It's an Analogy Son, an Ananalogy. Thanks for the link. The issue is
how do disparate systems agree on how to talk to one another, declare
reasonably enforced rules and abide by them. According to many here a
SYN does not need to be followed by a ACK but perhaps a SWIFTY is
perfectly reasonable and should be understood and enacted upon by both
parties.
Bill Oxley
Messaging Engineer
Cox Communications, Inc.
Alpharetta GA
404-847-6397
bill(_dot_)oxley(_at_)cox(_dot_)com
-----Original Message-----
From: John L [mailto:johnl(_at_)iecc(_dot_)com]
Sent: Saturday, August 05, 2006 1:13 AM
To: Oxley, Bill (CCI-Atlanta)
Cc: ietf-dkim(_at_)mipassoc(_dot_)org
Subject: RE: [ietf-dkim] SSP requirements
How does the post office do it? It receives mail from other countries
and determines what kind of stamps official franking etc to either
deliver or return to sender unopened.
International postal mail is one of the worst possible analogies for
Internet mail. It's a closed system consisting of only 190 post
offices,
each of which is a national monopoly. All the security is at the
perimeter, i.e., when you mail a letter to England, the USPS checks that
the stamp is real, but when the USPS hands it to RM, RM assumes it's OK.
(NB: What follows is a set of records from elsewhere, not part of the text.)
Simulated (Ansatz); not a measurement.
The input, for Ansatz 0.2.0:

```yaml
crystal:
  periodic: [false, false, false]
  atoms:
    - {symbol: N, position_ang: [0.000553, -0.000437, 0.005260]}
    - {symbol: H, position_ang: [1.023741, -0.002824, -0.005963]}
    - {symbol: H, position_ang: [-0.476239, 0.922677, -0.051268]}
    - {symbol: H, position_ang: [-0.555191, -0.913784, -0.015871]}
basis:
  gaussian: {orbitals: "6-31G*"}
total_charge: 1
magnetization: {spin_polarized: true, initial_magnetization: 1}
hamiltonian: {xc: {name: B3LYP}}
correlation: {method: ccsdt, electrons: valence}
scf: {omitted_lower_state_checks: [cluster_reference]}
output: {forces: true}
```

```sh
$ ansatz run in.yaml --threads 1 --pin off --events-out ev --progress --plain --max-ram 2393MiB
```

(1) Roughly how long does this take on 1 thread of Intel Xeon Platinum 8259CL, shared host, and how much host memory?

There's a complex settlement scheme to share postage revenue when the
bilateral flow of mail is unbalanced which has no online equivalent,
thank
goodness.
And, of course, there's no identity security at all on postal mail. I
can
write "Bill Oxley" as the return address on a letter, mail it, and no
post
office will notice or care.
Although it is completely irrelevant to Internet mail, the international
postal system, which goes back to the 1870s, and its history are quite
interesting. See http://www.upu.int.
DKIM is an electronic stamp, SSP (to me) appears to be the franking
system.
This is so wrong I don't know where to start.